From 56f1c797fcf9d02826163baf66d4c8cc5ae2f602 Mon Sep 17 00:00:00 2001
From: =?UTF-8?q?Kacper=20=C5=81ukawski?= <lukawski.kacper@gmail.com>
Date: Wed, 5 Mar 2025 22:40:58 +0100
Subject: [PATCH] Abstract the embedding providers

---
 .gitignore                                    |  5 +-
 README.md                                     | 26 ++++++-
 pyproject.toml                                |  9 ++-
 src/mcp_server_qdrant/embeddings/__init__.py  |  5 ++
 src/mcp_server_qdrant/embeddings/base.py      | 16 +++++
 src/mcp_server_qdrant/embeddings/factory.py   | 67 ++++++++++++++++++
 src/mcp_server_qdrant/embeddings/fastembed.py | 36 ++++++++++
 src/mcp_server_qdrant/qdrant.py               | 68 +++++++++++++------
 src/mcp_server_qdrant/server.py               | 56 +++++++++------
 tests/__init__.py                             |  1 +
 uv.lock                                       | 14 ++++
 11 files changed, 257 insertions(+), 46 deletions(-)
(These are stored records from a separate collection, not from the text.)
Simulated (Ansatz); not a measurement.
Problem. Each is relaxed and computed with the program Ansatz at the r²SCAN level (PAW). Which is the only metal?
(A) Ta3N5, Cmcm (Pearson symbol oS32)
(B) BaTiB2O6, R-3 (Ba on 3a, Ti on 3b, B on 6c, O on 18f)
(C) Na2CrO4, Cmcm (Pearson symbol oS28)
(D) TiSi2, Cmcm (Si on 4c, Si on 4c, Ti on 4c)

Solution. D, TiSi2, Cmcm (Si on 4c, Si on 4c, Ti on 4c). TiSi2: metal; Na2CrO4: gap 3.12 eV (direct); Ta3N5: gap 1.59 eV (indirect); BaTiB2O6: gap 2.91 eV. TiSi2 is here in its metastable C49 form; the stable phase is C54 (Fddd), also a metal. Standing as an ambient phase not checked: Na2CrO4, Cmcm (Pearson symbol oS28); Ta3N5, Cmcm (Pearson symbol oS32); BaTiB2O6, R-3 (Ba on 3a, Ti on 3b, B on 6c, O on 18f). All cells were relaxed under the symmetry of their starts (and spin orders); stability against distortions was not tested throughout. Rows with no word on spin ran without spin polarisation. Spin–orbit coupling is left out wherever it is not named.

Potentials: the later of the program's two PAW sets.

 create mode 100644 src/mcp_server_qdrant/embeddings/__init__.py
 create mode 100644 src/mcp_server_qdrant/embeddings/base.py
 create mode 100644 src/mcp_server_qdrant/embeddings/factory.py
 create mode 100644 src/mcp_server_qdrant/embeddings/fastembed.py
 create mode 100644 tests/__init__.py

diff --git a/.gitignore b/.gitignore
index 82f9275..66620d0 100644
--- a/.gitignore
+++ b/.gitignore
@@ -159,4 +159,7 @@ cython_debug/
 #  be found at https://github.com/github/gitignore/blob/main/Global/JetBrains.gitignore
 #  and can be added to the global gitignore or merged into this file.  For a more nuclear
 #  option (not recommended) you can uncomment the following to ignore the entire idea folder.
-#.idea/
+.idea/
+
+# Project-specific settings
+.aider*
diff --git a/README.md b/README.md
index 1ee679b..f430e0c 100644
--- a/README.md
+++ b/README.md
@@ -36,7 +36,7 @@ uv run mcp-server-qdrant \
   --qdrant-url "http://localhost:6333" \
   --qdrant-api-key "your_api_key" \
   --collection-name "my_collection" \
-  --fastembed-model-name "sentence-transformers/all-MiniLM-L6-v2"
+  --embedding-model "sentence-transformers/all-MiniLM-L6-v2"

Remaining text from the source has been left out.